Mr Edrei over at kamigoroshi.net has an interesting post on the current state of blogging in Malaysia. Change is an issue, and the kind of change is starting to become clearer with each passing month.

I feel that it’s become an issue of labels. If you want to have a ‘mackzul/jeffooi’ blog, you must satisfy certain requirements. If you wanna be a ‘boingboing’ type blog, you apparently need to satisfy certain requirements. This wasn’t how it was like about 4-5 years ago, as far as I remember.


I think we need to segregate between having an online presence and having a blog. Having a blog is such a fad, nowadays; even if you start up a blog/online diary now, you feel yourself sucked into the fad. If you’re not blogging of vlogging or photologging, you’re bloody podcasting. It’s bewildering!!! LOL…

I mean, just try it out (I know I have): pick any sensational news of the day and then blog about it. Then insert one pithy or eye-catching headline and voila! you have readership flooding to your blog. They don’t visit you because you have something interesting to say, they visit you because you have something sensational that they’re interested about.

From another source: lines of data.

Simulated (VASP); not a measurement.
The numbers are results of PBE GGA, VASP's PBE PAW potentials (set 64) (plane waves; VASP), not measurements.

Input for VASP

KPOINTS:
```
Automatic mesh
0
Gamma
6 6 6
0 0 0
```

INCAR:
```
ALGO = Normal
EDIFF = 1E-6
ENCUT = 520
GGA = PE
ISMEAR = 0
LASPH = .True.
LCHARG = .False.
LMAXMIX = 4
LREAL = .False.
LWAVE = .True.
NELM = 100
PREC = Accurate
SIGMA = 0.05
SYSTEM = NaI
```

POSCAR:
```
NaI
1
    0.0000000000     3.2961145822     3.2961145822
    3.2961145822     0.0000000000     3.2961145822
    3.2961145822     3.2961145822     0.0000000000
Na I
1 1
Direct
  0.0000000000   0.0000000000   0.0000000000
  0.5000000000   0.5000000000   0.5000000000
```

It’s the same thing with personal blogs, don’t you think? Just headline your post with something sensational, exhibitionist, etc, and suddenly readership rises. It’s not just a fad, it’s like a *cult of instant gratification* and the consumers are the audience.

I wonder, for example, how many people actually bother to read M. Bakri Musa’s blog, or how many appreciate Farish Noor’s articles appearing on MackZul’s websites, because these sorts of posts don’t pretend to regurgitate news, they actually say something. That’s just so rare, nowadays.

I wonder if we’re becoming slaves to our audience, rather than being true to what we feel.

As an aside, I hate the word ‘blog-o-sphere’ for a reason: before ‘blogger’, all ‘blogs’ were just ‘online diaries’ on pitas, diaryland, diary-x, livejournal, you name it. And the people there were just real, I suppose. Now the whole scene has become ’sexed up’. It’s not disheartening lah (like macam we’re all old, jaded ‘bloggers’; I don’t think it’ll be fair for us to take a paternal stance like this), it’s just funny how far things have changed.

Has the change been for better or worse? It’s hard to judge. I can appreciate totoro’s sentiment about kids nowadays growing up with technology at their fingertips; it just wasn’t that way for quite a number of us, and the internet has taken dramatic turns in the intervening time. The internet in its current form is reflective of current cyberculture, and nay-sayers run the risk of sounding antiquated. But then maybe blogging will prove to be a short-lived fad. Who knows?

I remember 10-11 years ago how I used to kena scolding after scolding for dialing up singapore to play legend of the red dragon (LoRD) on BBSes. How times have *really* changed.